Couchbase 4.0 CE benchmark (continue)

I’ve continued experimenting with couchbase 4.0 and noticed another issue.

Three server nodes:
3 * EC2 rx.xlarge with mounted 5000GB SSD volume (not EBS optimised) (Total size of 15T)
DataRam Quota 22407 MB (Total Ram ~66GB)
IndexRam Quota 2048 MB

  • Generated 2 indexes - one on node2 one the other on node3
    cqb> create index field1_idx on test (field1); // on node2
    cqb> create index field7_idx on test (field7); on node3

As previously I run the ycsb client and load the server with the following command:

ycsb load couchbase -s -P workloads/workloada -p recordcount=100000000 -p core_workload_insertion_retry_limit=3 -p couchbase.url=http://node1:8091/pools -p couchbase.bucket=test -threads 20

When trying to insert 100 million docs after about ~16 million the system crashes and the exceptions I see on the client side are:

Error inserting, not retrying any more. number of attempts: 4Insertion Retry Limit: 3
2016-01-21 11:56:56,896 1336057 [Thread-2] ERROR - Could not insert value for key usertable:user8661638711032907145
java.lang.RuntimeException: Timed out waiting for operation
** at net.spy.memcached.internal.OperationFuture.get( ~[spymemcached-2.9.1.jar:2.9.1]**
** at net.spy.memcached.internal.OperationFuture.getStatus( ~[spymemcached-2.9.1.jar:2.9.1]**
** at ~[couchbase-binding-0.7.0-SNAPSHOT.jar:na]**
** at ~[couchbase-binding-0.7.0-SNAPSHOT.jar:na]**
** at [core-0.7.0-SNAPSHOT.jar:na]**
** at [core-0.7.0-SNAPSHOT.jar:na]**
** at [core-0.7.0-SNAPSHOT.jar:na]**
Caused by: net.spy.memcached.internal.CheckedOperationTimeoutException: Timed out waiting for operation - failing node:
** at net.spy.memcached.internal.OperationFuture.get( ~[spymemcached-2.9.1.jar:2.9.1]**
** at net.spy.memcached.internal.OperationFuture.get( ~[spymemcached-2.9.1.jar:2.9.1]**
** … 6 common frames omitted**

Logs from all three nodes are here

Thanks in advance, Eli.

Hi @eli_golin, for YCSB which couchbase repo are you using?
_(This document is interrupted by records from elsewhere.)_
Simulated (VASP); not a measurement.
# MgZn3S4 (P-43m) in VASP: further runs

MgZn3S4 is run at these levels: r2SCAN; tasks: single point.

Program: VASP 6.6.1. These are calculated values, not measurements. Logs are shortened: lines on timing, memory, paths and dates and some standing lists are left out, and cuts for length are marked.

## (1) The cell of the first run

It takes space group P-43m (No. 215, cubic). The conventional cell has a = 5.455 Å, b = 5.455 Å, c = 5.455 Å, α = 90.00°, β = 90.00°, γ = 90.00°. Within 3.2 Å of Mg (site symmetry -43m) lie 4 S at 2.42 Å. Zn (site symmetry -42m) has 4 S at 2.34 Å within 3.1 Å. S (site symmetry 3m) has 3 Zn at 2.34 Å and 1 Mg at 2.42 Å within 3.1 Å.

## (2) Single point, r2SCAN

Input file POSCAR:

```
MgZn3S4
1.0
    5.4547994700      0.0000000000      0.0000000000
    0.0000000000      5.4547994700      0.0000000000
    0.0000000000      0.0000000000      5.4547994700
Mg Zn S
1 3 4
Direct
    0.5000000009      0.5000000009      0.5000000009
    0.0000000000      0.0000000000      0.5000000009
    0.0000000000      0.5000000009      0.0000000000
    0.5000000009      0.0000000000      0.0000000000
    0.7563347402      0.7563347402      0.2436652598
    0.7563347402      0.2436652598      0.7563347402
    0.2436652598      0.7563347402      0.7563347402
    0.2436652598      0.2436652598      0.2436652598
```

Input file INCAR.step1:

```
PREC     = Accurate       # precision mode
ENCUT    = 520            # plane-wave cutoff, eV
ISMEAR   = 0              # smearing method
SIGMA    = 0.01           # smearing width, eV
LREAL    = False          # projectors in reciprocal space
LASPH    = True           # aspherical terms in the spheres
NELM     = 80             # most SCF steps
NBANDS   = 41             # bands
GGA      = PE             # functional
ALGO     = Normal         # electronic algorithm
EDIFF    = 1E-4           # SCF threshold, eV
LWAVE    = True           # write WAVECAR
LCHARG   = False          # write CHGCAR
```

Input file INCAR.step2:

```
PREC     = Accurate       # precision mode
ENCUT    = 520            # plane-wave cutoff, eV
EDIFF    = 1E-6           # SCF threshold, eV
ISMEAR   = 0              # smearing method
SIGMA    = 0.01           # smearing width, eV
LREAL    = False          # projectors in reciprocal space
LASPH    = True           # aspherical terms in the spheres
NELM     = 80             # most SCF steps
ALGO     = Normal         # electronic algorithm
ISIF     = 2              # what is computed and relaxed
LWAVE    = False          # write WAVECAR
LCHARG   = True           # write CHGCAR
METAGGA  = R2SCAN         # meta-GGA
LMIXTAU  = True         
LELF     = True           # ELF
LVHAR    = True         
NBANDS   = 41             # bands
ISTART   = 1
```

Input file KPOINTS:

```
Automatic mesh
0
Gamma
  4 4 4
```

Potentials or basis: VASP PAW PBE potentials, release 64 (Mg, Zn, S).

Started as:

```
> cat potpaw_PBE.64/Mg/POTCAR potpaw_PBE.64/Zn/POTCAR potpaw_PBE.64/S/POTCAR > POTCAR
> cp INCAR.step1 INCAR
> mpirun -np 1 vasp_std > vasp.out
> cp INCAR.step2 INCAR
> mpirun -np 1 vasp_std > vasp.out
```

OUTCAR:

Sorry, but didn’t really get the question.

I am just pulling the latest from ycsb and working against it.
I think the version now is 0.7.0-SNAPSHOT

Hi… we ran the benchmark again yesterday.
We have 10 fields in each doc and I’ve created GSI indexes for 8 fields out of 10.
Put 4 of them on node2 and the remaining 4 on node3.
As before ycsb is working against node1.
We are running a single client instance with 20 threads.

We can see that the insertion speed during the first ~20M docs is around 11k ops/sec, but afterwards it is slowly rising towards 17k ops/sec (Wondering what is the cause of such behaviour)

Approximately after inserting 40M documents we start seeing “Temporary failures” from couchbase.
This is happening during the same time that couchbase’s memory is rising above the hight water mark(55.9GB) to approximately ~59GB.
So this is the first question, why isn’t the memory consumption being limited by the “hight watermark”?

Afterwards we can see that the insertions continue but occasionally with “Temporary failure” responses returned by the server. The client continues jumping above the “hight watermark” line another few times during its run (you can see it from the screenshots)

At around ~50M documents the client crashes with an exception related to timeout from memcached (the same exception as I posted before).

After the client crash I’ve noticed that one of the nodes is in the “pending” state and after awhile the other two nodes became "pending"as well.

The total number of documents inserted is ~60M (couchbase flushed the in memory documents after the client died).

I’m adding the client log + server logs.
Here are some monitoring snapshots that I’ve made.

Thanks, Eli.

Hi @eli_golin,Looks like your writes can still not keep up with the insertion rate. Disk write queue is just building up in the graphs. Couchbase does a memory write and can ingest fast but if the disk isn’t keeping up, we will eventually run out of space in memory to put new incoming updates.
You need better write throughput - to get that you can either use a better IO subsystem or get more nodes for the data service. I believe you are running this on AWS - which SKU is the VM for the nodes?
Other option is you can slow the inserts down and allow it to catch up with the disk writes.